"Then I can get food like this cooked every day," he said.
The 20-minute profile, which features Birch taking a helicopter ride over the Gold Coast to survey his empire of properties — some of which have doubled in value since purchase — comes at a difficult time for his style of investing.
Birch's business, which he runs with fellow investor Daniel Young, guides young Aussies through the same process he used to make it big — channelling equity from capital gains into deposits for new purchases, a technique which some critics describe as risky.
Last year, a crackdown by Australia's financial regulators on interest-only and investor mortgages forced the banks to impose stricter lending criteria.
Unable to come up with higher deposits or service higher interest payments, many investors bowed out of the market.

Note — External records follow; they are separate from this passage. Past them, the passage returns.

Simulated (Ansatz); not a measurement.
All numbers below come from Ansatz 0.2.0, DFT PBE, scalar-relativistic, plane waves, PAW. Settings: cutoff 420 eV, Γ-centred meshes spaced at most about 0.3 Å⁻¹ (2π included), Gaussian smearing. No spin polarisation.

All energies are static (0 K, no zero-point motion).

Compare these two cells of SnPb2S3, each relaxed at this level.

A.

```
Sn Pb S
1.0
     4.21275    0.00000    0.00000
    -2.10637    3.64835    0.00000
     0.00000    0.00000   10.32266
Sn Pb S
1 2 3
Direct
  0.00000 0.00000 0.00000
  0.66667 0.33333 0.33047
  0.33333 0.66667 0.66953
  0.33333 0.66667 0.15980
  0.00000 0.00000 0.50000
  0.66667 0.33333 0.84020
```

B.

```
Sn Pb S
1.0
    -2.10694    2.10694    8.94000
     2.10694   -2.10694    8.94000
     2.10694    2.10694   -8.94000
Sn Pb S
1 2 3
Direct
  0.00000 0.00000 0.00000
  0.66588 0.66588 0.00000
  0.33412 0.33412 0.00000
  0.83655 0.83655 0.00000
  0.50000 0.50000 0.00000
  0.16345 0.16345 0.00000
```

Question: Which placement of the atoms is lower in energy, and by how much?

That partly contributed to a housing correction which started in the second half of 2017, with national dwelling values slowing in October before turning negative in December.
Owning multiple, highly leveraged properties can quickly go south if interest rates rise.
While banks have already raised rates on interest-only and investor mortgages, the Reserve Bank has not touched the official cash rate since August 2016. Most experts don't believe the cash rate will move until at least the end of this year, if not later.
Birch said he wasn't worried.
"I believe interest rates are [here] to stay," he told Sunday Night. "Look, I've heard lots of these scenarios. Going back in 2003 when I signed my first contract I was shaking, I thought the same things myself. We're not a Detroit, we're not America, and our systems are heavily regulated to protect ourselves from that."
Telling the program his 200 properties were "not enough", Birch said he believed the best place to buy was the Gold Coast.
"The market here I think is only just scratching the surface," he said. "It's like Australia's Miami. Prices are still post-GFC prices, still very low."
The Sunday Night segment also features two of Birch's young clients, 26-year-old Rochelle Ryman and 23-year-old Ozkan Dagdasandara, who have purchased their first properties on salaries of just A$65,000 and A$50,000 respectively.
"It's like my hard work has paid off. I feel rewarded for my sacrifices," said Ryman, who has moved back in with her parents to save money.
"My weekly budget for my groceries, all my food, everything is A$30. If I spent over A$150 in one week I'd be feeling pretty sick."
Dagdasandara, who sold his beloved Nissan Skyline to come up with a deposit for a A$250,000 plot of land outside Newcastle, said he could be out travelling the world and spending but "at a certain point you realise time flies by".
"And then what, you're 25, 27, 30, no family, no kids, no lifestyle, there's no foundation to say this is who you are," he said.
It came as Birch, who last year revealed he was selling up some of his massive portfolio due to tightening finance conditions, hit back at a report which suggested he was struggling to meet his mortgage payments.
The Australian Financial Review reported earlier this month that Birch had been sued by his lender, Permanent Mortgages, after defaulting on a A$535,000 high-interest mortgage for a Gold Coast investment property.
Birch said the AFR story was "currently with the lawyers for misrepresentation".
"To confirm, I never got sued, the property never got repossessed, and the situation was that I had an overdue amount which equalled to one month's interest which was paid immediately as soon as it came to my attention," he said.
"Having 200-odd properties, the admin side of things can become a bit too much and not seeing the mail on time meant I had no idea of this."